Driving around Niagara County you may notice a military plane or two in the air. The Niagara Falls Air Reserve Station flies several planes a day on low level training exercises.
“It’s pretty crazy, planes are flying overhead all the time and I mean it’s pretty loud, said” Lockport Road resident Dave Lancomb. He says traffic by land and air makes life noisy around Lockport Road. But if Lancomb had to get rid of one, he’s gladly give up the low flying planes traveling to and from the Niagara Air Reserve Station.
“It’s three times as bad as the traffic. It’s just bad it’s annoying,” Lancomb added.
Annoying, but necessary according to area military officials. The base offers 60 various training operations to Air National Guard and Reserve Airmen.
“It’s tremendously mountainous in certain areas of Afghanistan. If we have to get a load into our Special Forces we can use the terrain by flying low level,” said Lieutenant Cornel Dave Re with the 914th Airlift Wing.
Re and Major Reed Mohilewsk briefed reporters at the Air Reserve Station Monday on the need to continue the low level flight training around Western New York.

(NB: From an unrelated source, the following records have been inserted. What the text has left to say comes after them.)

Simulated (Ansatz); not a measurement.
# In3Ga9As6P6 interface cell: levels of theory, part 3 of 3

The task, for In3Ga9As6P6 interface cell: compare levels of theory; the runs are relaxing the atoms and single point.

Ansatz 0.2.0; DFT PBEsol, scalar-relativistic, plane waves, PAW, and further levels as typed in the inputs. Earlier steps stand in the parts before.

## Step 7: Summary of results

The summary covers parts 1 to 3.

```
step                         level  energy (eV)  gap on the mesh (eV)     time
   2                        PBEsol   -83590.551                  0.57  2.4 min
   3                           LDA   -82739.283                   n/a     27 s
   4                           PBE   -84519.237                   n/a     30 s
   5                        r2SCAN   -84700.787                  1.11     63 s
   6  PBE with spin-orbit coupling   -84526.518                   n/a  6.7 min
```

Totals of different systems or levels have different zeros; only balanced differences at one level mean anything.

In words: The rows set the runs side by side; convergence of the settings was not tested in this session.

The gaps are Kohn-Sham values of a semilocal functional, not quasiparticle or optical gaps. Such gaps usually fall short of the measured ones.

Low level flying or “C-130” missions are considered anything under 3,000 feet. Airmen use these to transport everything from water to ammunition.
“We need to sneak in somewhere, so that nobody knows we’re there. Pick up something of drop something off. And sneak out,” said Major Mohilewsky with the 328th Airlift Squadron.
Lieutenant Cornel Re said before the air station underwent BRAC changes, it was used to primarily train airmen on mid-air refueling operations. They have since shifted their training to focus on air drops and other low level flying operations. The base conducts six low level training flights a day. The run two lines 12:30-3pm Monday through Thursday. There also an evening session from 3-10pm.
Military officials say they save their intense combat training for overseas desert terrain.
“There is a red flag mission where we can fly very aggressively, there’s no one out there and it mimics a wartime environment where we can fly more aggressively,” added Re describing a flight training course in Afghanistan.
The Buffalo-Niagara airspace is regulated by the Federal Aviation Administration and United States Air Force to make sure the airmen take caution around residential communities. Disgruntled residents often come from smaller neighborhoods under the air traffic.
“The FAA describes a community based on a population per square mile. And people think they’re in a community and they’re not,” explained Major Mohilewsky. He says the Air Force National Guard public affairs office fields daily complaint calls from people about the overhead noise. Mohilewsky says they return and address every call.
FAA and US Air Force regulations require navigators to fly 1,000 feet above designated communities. They also have to abide by the air space restrictions especially in the Buffalo Metropolitan area where there are numerous “no fly” zones.
Some Lockport Road residents say they have gotten use to the noise from the planes, but would like to see them travel a little higher and away from their homes.
“It get’s annoying a lot of times. I mean you live her for eight or nine years and you pretty much get used to it,” said Lockport Road neighbor Dave Lacomb.